September 16, 2021
Constitution Day Offers Opportunity to Examine Equity for All
September 17th is designated, by act of Congress, as Constitution Day and Citizenship Day, a day on which we as a nation “commemorate the formation and signing on September 17, 1787, of the Constitution and recognize all who, by coming of age or by naturalization, have become citizens.”
The Constitution is an incredible and enduring document, but it was not drafted for everyone and has contributed to systemic inequity since its founding. ACS is committed to reckoning with what we call the Constitution’s “founding failures.” This includes through our support for a Truth, Racial Healing, and Transformation Commission in the United States. This country needs legal transformation if we are to achieve a legal system that improves the lives of all people. Constitution Day is another opportunity to tell the truth about our laws and legal systems when it comes to race and equality in this country.
For instance, we are hosting a program today about the Constitution’s “founding failures” when it comes to Indian Country’s Sovereignty and Subordination. We cannot fully understand the Constitution without better understanding the provisions that directly address tribal sovereignty and the harm the U.S. government has committed against tribal nations and their people. Nor can we fully understand and appreciate citizenship without acknowledging the fact that Native Americans were deprived of full birthright citizenship until the Indian Citizenship Act was signed into law in 1924, and full voting rights until the enactment of the Civil Rights Act of 1965.

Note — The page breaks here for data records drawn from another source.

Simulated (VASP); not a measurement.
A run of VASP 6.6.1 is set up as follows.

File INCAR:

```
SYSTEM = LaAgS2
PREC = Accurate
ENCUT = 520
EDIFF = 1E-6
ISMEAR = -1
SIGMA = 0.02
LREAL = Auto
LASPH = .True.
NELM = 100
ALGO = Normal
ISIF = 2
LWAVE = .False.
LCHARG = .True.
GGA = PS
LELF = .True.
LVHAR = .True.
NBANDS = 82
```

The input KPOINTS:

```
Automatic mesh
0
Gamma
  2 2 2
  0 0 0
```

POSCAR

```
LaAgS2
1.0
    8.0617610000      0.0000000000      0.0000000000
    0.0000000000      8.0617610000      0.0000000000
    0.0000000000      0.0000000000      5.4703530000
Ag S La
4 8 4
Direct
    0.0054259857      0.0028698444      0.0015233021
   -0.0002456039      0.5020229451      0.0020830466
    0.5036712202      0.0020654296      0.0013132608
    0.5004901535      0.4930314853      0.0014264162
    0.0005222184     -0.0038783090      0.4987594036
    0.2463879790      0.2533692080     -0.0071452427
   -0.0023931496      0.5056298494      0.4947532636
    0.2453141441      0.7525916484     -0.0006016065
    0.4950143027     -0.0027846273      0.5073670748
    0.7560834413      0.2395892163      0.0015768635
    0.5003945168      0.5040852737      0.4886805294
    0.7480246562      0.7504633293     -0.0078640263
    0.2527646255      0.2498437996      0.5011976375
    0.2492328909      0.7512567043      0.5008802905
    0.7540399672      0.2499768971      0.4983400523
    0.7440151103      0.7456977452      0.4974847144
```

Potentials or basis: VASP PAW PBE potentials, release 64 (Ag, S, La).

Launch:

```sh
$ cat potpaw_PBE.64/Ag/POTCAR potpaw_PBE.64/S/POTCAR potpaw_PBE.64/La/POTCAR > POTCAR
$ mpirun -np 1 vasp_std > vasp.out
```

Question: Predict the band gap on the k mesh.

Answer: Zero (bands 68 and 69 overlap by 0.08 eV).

Indian law has been kept at the margins of the American legal narrative despite important questions that implicate our entire system. Our program delves into these questions. If you miss the program today, I strongly encourage you to catch the video of it, which will be available on our website soon. You can also access videos from our previous “Founding Failures” programs online, including “Reckoning with Our Constitution’s Generational Impacts on Health and Well-Being,” and “The Consequences of the Constitution’s Original Sin for Our Criminal Legal System.” We have to reckon with the past and with our Constitution if we want a more just future.
I also want to thank all our members who signed up and participated in ACS’s Constitution in the Classroom. This initiative gives lawyers and law students the opportunity to teach lessons on various constitutional topics to elementary, middle, and high school students. Our curriculum this year focused on the timely topic of the 14th Amendment and Brown v. Board of Education. This ACS Initiative is an excellent opportunity for our network to share our expertise and passion for the law with young people, who just might be future ACS members!